The recent firestorm over the new part-time teaching job of second lady Karen Pence highlights again the deep unprofessionalism of many in the media who appear not just lacking in, but actually hostile to, traditional faith.
In return, the faithful are getting very, very angry at it.
In case you missed it, Pence has accepted a part-time teaching job at a school that asks its employees to agree with an expression of faith that includes assertion that all nonmarital sex, homosexual or heterosexual, is immoral. Virtually every major media outlet ignored the hetero-ban and labeled the school “anti-gay,” while many journalists took to Twitter to fulminate against Pence and the school.
Judging from my own Twitter feed, which has been inundated with notes of support for Pence and anger at the media, the unfair coverage has struck a deep and raw nerve. As well it should. One fears, however, that the journalists still don’t even begin to understand, or even care about, the legitimate fury growing against them.

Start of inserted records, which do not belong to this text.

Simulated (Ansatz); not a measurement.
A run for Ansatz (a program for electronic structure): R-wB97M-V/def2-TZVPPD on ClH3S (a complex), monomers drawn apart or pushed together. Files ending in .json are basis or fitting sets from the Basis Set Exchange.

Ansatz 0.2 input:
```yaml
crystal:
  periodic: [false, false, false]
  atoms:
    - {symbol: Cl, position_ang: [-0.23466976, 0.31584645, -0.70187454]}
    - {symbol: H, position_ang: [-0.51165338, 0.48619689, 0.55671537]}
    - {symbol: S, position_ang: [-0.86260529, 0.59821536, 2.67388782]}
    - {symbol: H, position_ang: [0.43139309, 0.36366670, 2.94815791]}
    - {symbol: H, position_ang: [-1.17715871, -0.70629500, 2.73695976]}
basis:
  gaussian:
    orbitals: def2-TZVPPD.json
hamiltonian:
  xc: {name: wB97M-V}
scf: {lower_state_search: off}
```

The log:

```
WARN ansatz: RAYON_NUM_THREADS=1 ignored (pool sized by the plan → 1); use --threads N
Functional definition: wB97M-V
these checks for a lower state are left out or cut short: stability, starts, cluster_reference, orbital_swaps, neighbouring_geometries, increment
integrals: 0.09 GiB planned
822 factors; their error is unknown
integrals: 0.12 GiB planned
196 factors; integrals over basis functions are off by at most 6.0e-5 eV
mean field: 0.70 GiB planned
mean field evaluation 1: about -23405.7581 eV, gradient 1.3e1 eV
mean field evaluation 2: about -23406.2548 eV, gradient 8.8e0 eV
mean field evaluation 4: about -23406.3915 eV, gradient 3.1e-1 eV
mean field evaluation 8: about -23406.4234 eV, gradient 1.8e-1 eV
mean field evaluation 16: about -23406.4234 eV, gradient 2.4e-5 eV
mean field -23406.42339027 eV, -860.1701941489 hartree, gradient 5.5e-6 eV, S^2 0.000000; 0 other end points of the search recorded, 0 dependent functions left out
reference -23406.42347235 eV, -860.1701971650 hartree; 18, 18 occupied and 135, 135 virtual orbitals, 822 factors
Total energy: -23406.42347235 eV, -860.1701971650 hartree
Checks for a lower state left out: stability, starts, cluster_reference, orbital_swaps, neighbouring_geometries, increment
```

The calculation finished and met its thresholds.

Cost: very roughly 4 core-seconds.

There is no problem with journalists deciding they aren’t traditionalist believers themselves, or not believers at all. There is something deeply wrong, however, with them being actively hostile to traditional faith, and even more wrong if they make not a single reasonable effort to understand it. Their attitude is a serious form of bigotry as it makes broad and negative assumptions, without foundation, about entire groups of people.
The media’s antipathy to faith, and its sheer cluelessness about it, is nothing new. Seared into my brain is the subhead of a major news magazine feature story back in about 1993 — alas, before magazine stories were saved on the Internet, so I can’t remember whether it was Time or Newsweek, but it’s still in my files in my attic somewhere — which read as follows: “The surprising unsecularity of the American public.”
I’ve written about this before. The first problem here is the assumption that “secularity” is the norm, so that the awkward, jury-rigged nonword “unsecularity” is used rather than the more obvious, and normal, “faithfulness” or even “religiosity” — although the latter carries a slightly different, perhaps negatively tinged, connotation. Actually, in my handy 1975 Webster’s New Collegiate Dictionary on my work desk, there’s not even any such word as “secularity” — although “secularism” does make an appearance. Good journalists know this word choice actually is important: When one must twist the language into knots in order to reinvent the very idea of what the norm is, one isn’t doing objective reporting.
It is a truly bizarre idea that in a nation where, at the time, some 90 percent of the citizenry called itself religious, it should be even remotely surprising to any sentient person that the public wasn’t “secular.” The whole premise of the feature story was self-evidently absurd, akin to writing a story about how “surprising” it is that dogs chase cats.
Surveys and anecdotal evidence show that journalists in general, especially in national outlets, are more likely to be atheists, agnostics, or irreligious than the general public. Professional ethics should require, then, that they make extra efforts to understand the other side, since they cover a still-largely-faithful populace.
Misreporting like that involving Pence, in such a light, becomes not just a matter of innocent ignorance, but of willful blindness that amounts to outright bias. The bias is shameful, and the news resulting from it often truly is fake.